Let's explore the rich and complex relationship of data and technology with the Slow Lane. The question is how data and technology can live up to their promise, when we have to deal with complex human needs.
"The biggest critique that Freefrom gets, almost always from people in the tech world, is that we're doing too much. We've gotten a lot of pushback that we aren't using technology across the board." - Sonya Passi, Founder of Freefrom
Why of all things would people from the tech world criticize Freefrom, a non-profit organization that ensures that survivors of intimate partner violence have the resources to get safe, heal, and prevent future harm?
The answer goes right to the heart of the love/hate relationship between the Slow Lane and tech.
The Promised Land
Serlo is the kind of success story that gets the Slow Lane excited about the promises of technology. A group of high school students who built their own collaborative learning platform, inspired by Wikipedia. Serlo is tailored to empower students with diverse learning needs, and despite its miniscule EUR 350,000 budget, it serves 1,5 million students every month. Technology, here, makes it possible to serve countless students for free without commercializing their data. Technology, here, spreads the tools for great education experiences, powered by students, teachers, and volunteers. As an organization, Serlo is owned by members of a non-profit association – teachers, students, contributors – all committed to keeping Serlo free, and free from advertising or other commercial practices. It is transparent about where its money comes from. Decisions aren't taken by executives, but a plenary of forty-five members of the team. The whole of Serlo, in short, is simply designed to empower young people to learn better, individually and in teams.

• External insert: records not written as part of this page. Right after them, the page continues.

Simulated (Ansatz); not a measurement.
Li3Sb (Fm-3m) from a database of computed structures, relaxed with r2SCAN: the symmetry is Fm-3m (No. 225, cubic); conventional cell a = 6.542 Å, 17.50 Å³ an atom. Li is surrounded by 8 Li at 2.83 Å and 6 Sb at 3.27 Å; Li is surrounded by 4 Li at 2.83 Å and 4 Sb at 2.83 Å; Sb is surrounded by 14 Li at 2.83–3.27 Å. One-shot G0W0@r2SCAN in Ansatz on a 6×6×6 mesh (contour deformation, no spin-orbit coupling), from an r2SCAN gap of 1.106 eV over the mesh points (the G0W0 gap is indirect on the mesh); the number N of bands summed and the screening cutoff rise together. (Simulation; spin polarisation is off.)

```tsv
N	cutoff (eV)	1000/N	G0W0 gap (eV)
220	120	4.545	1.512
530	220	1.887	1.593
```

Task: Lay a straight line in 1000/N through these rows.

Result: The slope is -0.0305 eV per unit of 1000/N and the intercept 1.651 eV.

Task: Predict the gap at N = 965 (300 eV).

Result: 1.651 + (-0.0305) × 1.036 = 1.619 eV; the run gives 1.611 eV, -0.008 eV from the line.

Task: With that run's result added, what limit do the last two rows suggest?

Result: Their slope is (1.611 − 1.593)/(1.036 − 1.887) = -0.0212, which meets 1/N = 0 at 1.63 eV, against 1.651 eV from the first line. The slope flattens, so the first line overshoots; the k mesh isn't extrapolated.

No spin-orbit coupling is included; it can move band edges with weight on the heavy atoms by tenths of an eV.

Building a piece of technology that is useful to an almost unlimited number of users is a compelling proposition. Movements hope to achieve the kind of network effects that have made Serlo so cost-effective, in which users become volunteers who create more content, that, in turn, makes Serlo more useful to students and teachers. And like Community Solutions, many Slow Lane movements are interested in data to improve their outcomes. Built for Zero collects real-time, by name data to more effectively help every person experiencing homelessness (see Story). In other cases, movements collect data. The Syrian Archive collects thousands of videos of human rights violations uploaded by people in Syria. It is run by Mnemonic, an NGO that provides this data openly, to support the work of human rights defenders, like journalists and investigators. Without it, human rights organization risk losing vital evidence to the moderation practices of platforms like Facebook or YouTube.
If Only It Wasn't So Hard
"We have laws that work against us solving intimate partner violence. I can't create an app to fix that. I've got to engage with the humans. Part of the way that intimate partner violence thrives is that it isolates people. And it creates such financial devastation, that you're unable to engage in your community and your society in a way that you once could or would want to. I can't create an app for breaking isolation, either." - Sonya Passi
Tech holds all these promises, and more. Making it happen, is much harder. And that brings us back to Sonya Passi's comments, about her biggest critics being people from the tech world. Most of the money to fund the costly, and risky, development of technology comes from people who have made it in the tech business. Few Slow Lane movements have the skills that Serlo had, to build their own technology. Technology is so costly to develop, in part because programmers are expensive, but also because it is so hard to build something that works. It takes a lot of trial and error to see, for example, if students will use a learning tool. Then, it can take a very long time to get a lot of users to achieve the desired impact. Technology only really becomes cheap once it is successful. Conventional donors and philanthropists have long preferred to fund predictable projects that are guaranteed to help people. That changed, when successful tech entrepreneurs looked to bring their experience to the field of social change. They provided a new opportunity to the Slow Lane, enthusiasm and money for tech.
Go All In!
We can work backwards from here. People from the tech world criticized Sonya because they wanted her to reach more victims, faster. Their instinct was to do what they had done in business: get to scale, fast. Instead of offering a variety of services to survivors of intimate partner violence, they wanted her to pick one service, like providing money, and use technology to make it big. Sonya insisted that this made no sense, when complex human conditions call for holistic care, not a quick fix. Sonya was also interested in developing technology to become more effective and empower more people. Many people from the tech world lose interest at this point. Tech for them is an all or nothing game.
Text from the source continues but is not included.